Use Matched Filtering (MF) to find the abundances of user-defined endmembers using a partial unmixing. This technique maximizes the response of the known endmember and suppresses the response of the composite unknown background, thus matching the known signature. It provides a rapid means of detecting specific materials based on matches to library or image endmember spectra and does not require knowledge of all the endmembers within an image scene. This technique may find some false positives for rare materials. See Spectral Tools References and Matched Filtering Results for additional information.

Note: You can use MTMF to reduce the number of false positives.
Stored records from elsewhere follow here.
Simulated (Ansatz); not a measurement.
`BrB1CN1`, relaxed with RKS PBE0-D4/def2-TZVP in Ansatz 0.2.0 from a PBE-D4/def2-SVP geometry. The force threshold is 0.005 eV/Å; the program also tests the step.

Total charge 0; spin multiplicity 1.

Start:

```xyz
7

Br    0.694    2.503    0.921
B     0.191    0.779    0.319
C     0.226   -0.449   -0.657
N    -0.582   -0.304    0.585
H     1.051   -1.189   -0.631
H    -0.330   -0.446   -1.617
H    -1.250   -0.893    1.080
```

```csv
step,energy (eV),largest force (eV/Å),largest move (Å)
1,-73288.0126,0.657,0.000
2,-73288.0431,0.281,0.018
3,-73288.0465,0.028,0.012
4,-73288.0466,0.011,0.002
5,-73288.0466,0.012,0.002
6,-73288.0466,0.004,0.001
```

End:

You can write a script to performed Matched Filtering using the MatchedFilter task.

  1. From the Toolbox, select Spectral > Mapping Methods > Matched Filtering. The Matched Filter Input File dialog appears.
  2. Select the input file and perform optional spatial and spectral subsetting, and/or masking, then click OK.
  3. Click OK. The Endmember Collection:Matched Filter dialog appears.
  4. Import spectra to match.
  5. Click Apply. The Matched Filter Parameters dialog appears.
  6. Use the toggle button to select Compute New Covariance Stats and enter an output statistics filename, or toggle to Use Existing Stats File.
  7. If you selected Compute New Covariance Stats: To remove anomalous pixels before calculating background statistics, enable the Subspace Background check box. Then, specify in the Background Threshold field the fraction of the background in the anomalous image to use for calculating the subspace background statistics. The threshold range is 0.500 to 1.000 (the entire image).
  8. Select output to File or Memory.
  9. From the Output Data Type drop-down list, select Byte or Floating Point.
  10. If you select Byte, enter a Min and Max stretch value.
  11. Click OK. If you selected Use Existing Stats File, select the statistics file that corresponds to the input data file when the Input File dialog appears. This statistics file must contain both the mean and covariance statistics for the input data.

Matched Filtering Results

The results of MF appear as a series of gray scale images, one for each selected endmember. Floating-point results provide a means of estimating the relative degree of match to the reference spectrum and approximate sub-pixel abundance, where 1.0 is a perfect match.

You should stretch each image.

If you selected byte data type output, use the data in the upper tail of the histogram for the stretch.

The data histogram of the background material is centered around 0, and the target (endmember) appears in the upper tail of the histogram (see the figure below). Therefore, the data in the upper tail of the histogram should be stretched from about 0.1 to about 0.65 to show only pixels containing the target material. Image values in the symmetric histogram distribution centered on 0 are background areas.

Note: You can set a default stretch range so that you do not have to stretch the data each time they are displayed.